6. One of the first statements of something close to the Identity Thesis appears in Williams (Citation1979): ‘If there are reasons for action, it must be that people sometimes act for those reasons, and if they do, their reasons must figure in some correct explanation of their action […].’ Williams (Citation1979, 102) and ‘If something can be a reason for action, then it could be someone's reason for acting on a particular occasion, and it would then figure in an explanation of that action’ Williams (Citation1979, 106). Admittedly, it is controversial whether to interpret the expression ‘someone's reason’ as equivalent to the notion ‘motivating reason’, and hence whether to interpret the statement as an expression of the Identity Thesis (and the same might be true with other authors I mentioned above), but those who defend the Identity Thesis sometimes refer back to Williams, and so I will read him in this way. The term ‘Identity Thesis’ was introduced by Heuer (Citation2004). She interprets the thesis as concerned with the explanation of action (see Section 7).
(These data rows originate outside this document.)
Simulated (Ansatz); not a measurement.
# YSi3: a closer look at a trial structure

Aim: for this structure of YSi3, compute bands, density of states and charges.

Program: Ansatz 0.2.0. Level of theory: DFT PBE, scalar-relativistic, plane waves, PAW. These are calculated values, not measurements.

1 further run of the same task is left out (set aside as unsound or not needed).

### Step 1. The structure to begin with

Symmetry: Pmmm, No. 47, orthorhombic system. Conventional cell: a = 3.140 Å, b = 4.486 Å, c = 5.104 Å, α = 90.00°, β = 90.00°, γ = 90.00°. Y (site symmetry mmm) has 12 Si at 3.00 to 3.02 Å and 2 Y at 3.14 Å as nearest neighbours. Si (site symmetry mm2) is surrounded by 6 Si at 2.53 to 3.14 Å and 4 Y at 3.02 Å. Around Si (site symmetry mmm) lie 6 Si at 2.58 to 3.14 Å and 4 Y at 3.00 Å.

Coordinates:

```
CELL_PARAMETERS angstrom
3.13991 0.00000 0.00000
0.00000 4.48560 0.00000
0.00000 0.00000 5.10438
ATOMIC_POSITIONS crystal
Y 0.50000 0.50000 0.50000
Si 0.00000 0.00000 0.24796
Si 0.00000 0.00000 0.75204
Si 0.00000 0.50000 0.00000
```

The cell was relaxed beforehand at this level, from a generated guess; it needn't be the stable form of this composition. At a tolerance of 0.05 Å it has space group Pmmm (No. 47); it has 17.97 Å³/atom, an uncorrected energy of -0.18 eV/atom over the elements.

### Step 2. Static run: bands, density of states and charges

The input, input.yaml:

7. Proponents of the Identity Thesis also believe that there are normative reasons and that people sometimes act for them. Thus their rationale for considering the Identity Thesis to be a truism is not that the conditional is trivially true because the antecedent is false. I will not discuss this possible argument because it is not an argument that they would give.

8. An example is Dancy's normative constraint on any theory of reasons, namely that ‘a motivating reason, that in the light of which one acts, must be the sort of thing that is capable of being among the reasons in favor of so acting; it must, in this sense, be possible to act for a good reason’ (Dancy Citation2000, 103). From this ontological constraint he argues that Psychologism for motivating reasons is wrong.

9. Some readers may find this argument not worth discussing. They may simply skip it. However, in discussion it has been suggested to me as an argument for the Identity Thesis. Moreover, I think many use premise (3.1) at least as a rule of thumb and are indeed influenced by it when thinking about reasons. So it does seem worthwhile to state explicitly that this argument does not work.

10. Another counterexample could be construed along these lines if we assumed that whenever an agent acts in an emotional state, the agent necessarily acts in some state of health.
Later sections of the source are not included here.